Holzhauer’s second advantage, as Labbett sees it, is the speed of his recall. “Good quizzers often need a couple of seconds to think of the answer,” Labbett told me. “James doesn’t.” This is a skill that’s not as responsive to practice, and it’s a valuable edge in a game that prizes quickness. So is a proficiency with Jeopardy’s finicky buzzers, which many contestants struggle to time correctly. Holzhauer’s mastery of the buzzer is what allows him to get in ahead of other contestants, even when all three of them might know the correct response.

The third element of the trinity is Holzhauer’s mind for strategy. When in control of the board, he rarely hesitates to pick his next clue—often doing so with an eye for Daily Doubles, tiles that essentially let players wager as much of their money as they’d like—and calibrates his bets without much apparent anguish.

“I know a lot of very good trivia players who would never be able to work out the complex wagers that he does on the Daily Double, because they just wouldn’t be able to think as fast as that,” Labbett said. The ability to make such on-the-fly calculations, Labbett noted, doesn’t necessarily overlap with trivia expertise—trivia usually doesn’t require people to do math on the spot.

What’s helpful to Holzhauer in this regard is his professional background. He is a Las Vegas–based sports gambler, and as such is comfortable not just making risk-benefit calculations, but also putting significant amounts of money on the line. Jennings, during the first 14 episodes of his 74-game, $2.5 million run 15 years ago, placed an average wager of $2,700 on Daily Doubles and $6,175 on Final Jeopardy (the show’s last clue, on which everyone bets). Holzhauer, meanwhile, has averaged $9,879 on Daily Doubles and $26,686 on Final Jeopardy as of Tuesday night. (Episodes of Jeopardy are usually taped months in advance.)

“I would never have had the stomach for those kinds of bets,” Jennings recently told Wired. If he did, maybe he’d have had a chance of winning money at the rate Holzhauer has. Over Jennings’s first 14 games, his overall net gain on Daily Doubles was $48,600. Holzhauer’s has been $319,366.

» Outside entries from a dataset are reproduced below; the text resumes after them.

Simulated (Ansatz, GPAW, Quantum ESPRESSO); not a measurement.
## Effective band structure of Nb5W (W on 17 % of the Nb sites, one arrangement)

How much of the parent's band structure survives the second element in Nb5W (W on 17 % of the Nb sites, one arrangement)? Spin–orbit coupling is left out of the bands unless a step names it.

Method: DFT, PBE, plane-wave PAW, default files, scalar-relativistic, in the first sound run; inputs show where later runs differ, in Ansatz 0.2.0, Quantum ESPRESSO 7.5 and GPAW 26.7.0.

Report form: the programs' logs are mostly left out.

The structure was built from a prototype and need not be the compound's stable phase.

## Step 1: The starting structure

But even setting aside these successful bets, Holzhauer is outperforming Jennings—and every other contestant, ever—in providing correct responses. Jeopardy devotees tally up something called a “Coryat score” (named for a 1996 contestant named Karl Coryat), which reflects a player’s raw trivia and buzzer abilities, isolated out from the rewards of smart betting. The figure is calculated, more or less, by adding up the value of every correct response a player gives, and subtracting the value of every incorrect response.

According to Andy Saunders, who runs a site called The Jeopardy! Fan, the average Coryat score of a Jeopardy contestant is $11,300. Through 14 games, Jennings’s was $28,786. So far, Holzhauer has him beat by about $1,000—which makes his the highest Coryat score ever. (For the record, the highest conceivable Jeopardy score, wagers included, has been calculated to be $566,400, though this would require a highly unusual arrangement of Daily Doubles, to say nothing of being able to buzz in and give every single correct response.)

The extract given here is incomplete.